Posted November. 02, 2005 05:07,
Grand National Party (GNP) floor leader Kang Jae-sup said yesterday that when the opposition party criticizes the administration and the president, it does not become headline news, but when it is done by the party in power, it becomes the center of attention. His remarks indicate that the pro-Roh and anti-Roh conflict going on within the ruling Uri Party since the October 26 re-elections may reverse the political situation back in favor of the government party.
Voices from the GNP are even criticizing their own party, saying, Uri Party members have the power to attract the interest of the public, but we dont.
This self-deprecating assessment on the part of some GNP members is justified by the fact that despite winning landslide victories in both the June local elections and the August re-elections in 2002, it was still defeated in the presidential elections after being swept aside by the political momentum of Roh Moo-hyun and Chung Mong-joons decision to field a single candidate.

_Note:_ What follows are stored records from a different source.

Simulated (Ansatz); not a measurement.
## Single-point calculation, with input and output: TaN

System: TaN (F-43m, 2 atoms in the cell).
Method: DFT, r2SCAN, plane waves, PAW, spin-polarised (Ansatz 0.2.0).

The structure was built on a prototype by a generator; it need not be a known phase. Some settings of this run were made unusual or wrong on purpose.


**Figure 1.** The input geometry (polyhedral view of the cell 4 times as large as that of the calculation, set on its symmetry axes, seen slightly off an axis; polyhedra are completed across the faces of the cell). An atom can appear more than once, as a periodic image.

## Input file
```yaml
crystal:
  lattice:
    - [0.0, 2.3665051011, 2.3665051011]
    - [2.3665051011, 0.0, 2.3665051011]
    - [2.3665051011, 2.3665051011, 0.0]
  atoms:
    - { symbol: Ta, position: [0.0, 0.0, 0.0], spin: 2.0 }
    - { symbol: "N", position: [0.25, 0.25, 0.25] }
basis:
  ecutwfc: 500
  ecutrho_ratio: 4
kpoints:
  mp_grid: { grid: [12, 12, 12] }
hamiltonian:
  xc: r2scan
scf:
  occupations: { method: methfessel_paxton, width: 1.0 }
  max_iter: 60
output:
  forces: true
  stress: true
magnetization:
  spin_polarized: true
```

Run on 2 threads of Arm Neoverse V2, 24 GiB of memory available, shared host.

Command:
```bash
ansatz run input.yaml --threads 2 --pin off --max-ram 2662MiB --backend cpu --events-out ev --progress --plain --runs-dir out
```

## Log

The opposition party is facing the same concerns now as it did in December 2000 when younger members of the New Millennium Democratic Party (MDP) demanded that loyalists of then-President Kim Dae-jung in the MDP step down. GNP leaders however neglected the calls for reform and were complacent in the idea that their Chairman Lee Hoi-chang would reign supreme.
Park Geun-hye, a supreme council member at the time, had been demanding a separation of candidates for party chairman and national president, but left the GNP in protest of its failure to carry out reforms.
GNP younger members calling for party reform yesterday was a re-enactment of what happened four years ago.
The trouble is that the GNP is still as lax as ever, content with what benefits it can accrue when the ruling party blunders. Two days ago, encouraged by the non-guilty verdict of members charged with misappropriating campaign funds in the 1996 presidential elections, the GNP went on the offensive, arguing that previous scandals related to former Chairman Lee Hoi-chang were also political hoaxes. However, the party has failed miserably in coming up with vision and alternatives to revive the economy, which would have created political momentum for itself.
The GNP also has been taking a populist stance. For example, in its real estate policies, it first proposed plans bolder than those of the ruling party, including heavy taxes on families owning two houses, but later backtracked when met with criticism.
Recently, some GNP assemblymen from agricultural regions have been opposing the ratification of the rice negotiations, casting doubts upon their political identities.
The GNP, which failed to fulfill its responsibility, cannot escape its share of the blame for the current conflict in state affairs. An opposition party unable to propose political agenda alternatives or to give a compelling answer to the question of why it should win back the reins of government is a drag on the people of this nation. So much so, that core members of the ruling party still claim that they are sure to win the next presidential election.